Open access peer-reviewed chapter

Application of Deep Learning Approaches for Enhancing Mastcam Images

By Ying Qu, Hairong Qi and Chiman Kwan

Submitted: January 7th 2020Reviewed: July 22nd 2020Published: November 4th 2020

DOI: 10.5772/intechopen.93446

Downloaded: 71

Abstract

There are two mast cameras (Mastcam) onboard the Mars rover Curiosity. Both Mastcams are multispectral imagers with nine bands in each. The right Mastcam has three times higher resolution than the left. In this chapter, we apply some recently developed deep neural network models to enhance the left Mastcam images with help from the right Mastcam images. Actual Mastcam images were used to demonstrate the performance of the proposed algorithms.

Keywords

  • Mastcam
  • Curiosity rover
  • image fusion
  • pansharpening
  • deep learning
  • Dirichlet-net
  • U-net
  • transition learning

1. Introduction

The Curiosity rover (Figure 1) has several instruments that are used to characterize the Mars surface. For example, the Alpha Particle X-Ray Spectrometer (APXS) [1] can analyze rock samples collected from the robotic arm and extract compositions of rocks; the Laser Induced Breakdown Spectroscopy (LIBS) [2] can extract spectral features from the vaporized fumes and deduce the rock compositions at a distance of 7 m; and the Mastcam imagers [3] can perform surface characterization from 1 km away.

Figure 1.

Curiosity rover and its onboard instruments [7].
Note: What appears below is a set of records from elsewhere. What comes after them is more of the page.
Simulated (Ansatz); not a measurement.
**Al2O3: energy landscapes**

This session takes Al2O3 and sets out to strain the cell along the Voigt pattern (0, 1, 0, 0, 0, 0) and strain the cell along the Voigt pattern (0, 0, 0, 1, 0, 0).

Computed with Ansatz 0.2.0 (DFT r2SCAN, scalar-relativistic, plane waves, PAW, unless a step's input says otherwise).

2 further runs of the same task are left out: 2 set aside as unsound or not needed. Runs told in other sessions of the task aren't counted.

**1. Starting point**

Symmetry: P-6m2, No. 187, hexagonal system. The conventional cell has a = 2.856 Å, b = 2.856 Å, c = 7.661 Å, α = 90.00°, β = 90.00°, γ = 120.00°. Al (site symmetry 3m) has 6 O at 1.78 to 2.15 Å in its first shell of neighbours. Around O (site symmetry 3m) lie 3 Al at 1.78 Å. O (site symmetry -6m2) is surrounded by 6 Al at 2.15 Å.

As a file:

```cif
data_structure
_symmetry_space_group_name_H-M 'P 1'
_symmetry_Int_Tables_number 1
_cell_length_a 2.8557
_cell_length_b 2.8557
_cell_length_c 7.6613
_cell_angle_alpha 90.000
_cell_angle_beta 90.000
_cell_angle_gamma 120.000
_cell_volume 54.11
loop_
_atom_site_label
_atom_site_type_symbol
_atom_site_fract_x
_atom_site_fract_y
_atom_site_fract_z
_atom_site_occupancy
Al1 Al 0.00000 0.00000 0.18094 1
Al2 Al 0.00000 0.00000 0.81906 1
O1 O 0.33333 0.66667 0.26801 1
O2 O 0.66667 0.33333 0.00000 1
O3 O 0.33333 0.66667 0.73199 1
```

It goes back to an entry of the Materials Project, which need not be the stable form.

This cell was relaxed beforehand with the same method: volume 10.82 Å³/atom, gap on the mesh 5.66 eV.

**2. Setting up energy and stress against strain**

The two Mastcam multispectral imagers are separated by 24.2 cm [3]. As shown in Figure 2, the left Mastcam (34 mm focal length) has three times the field of view of the right Mastcam (100 mm focal length). In other words, the right imager has three times higher resolution than that of the left. To generate stereo image or construct a 12-band image cube by fusing bands from the multispectral imagers from the left and right Mastcams [4, 5, 6], a practical solution is to downsample the resolution of the right images to that of the left images, which would avoid the artifacts caused by Bayer pattern [7] or the JPEG compression loss [8]. Although this approach has practical merits, it may restrict the potential ability of Mastcams. First, downsampling the right images will throw away those high spatial resolution pixels in the right bands. Second, the lower resolution of the current stereo images may degrade the augmented reality or virtual reality experience of users. If one can apply some advanced pansharpening algorithms to the left bands, then one can have 12 bands of high-resolution image cube for the purpose of stereo vision and image fusion.

Figure 2.

The two Mastcam imagers [9]. (a) Left Mastcam (b) Right Mastcam.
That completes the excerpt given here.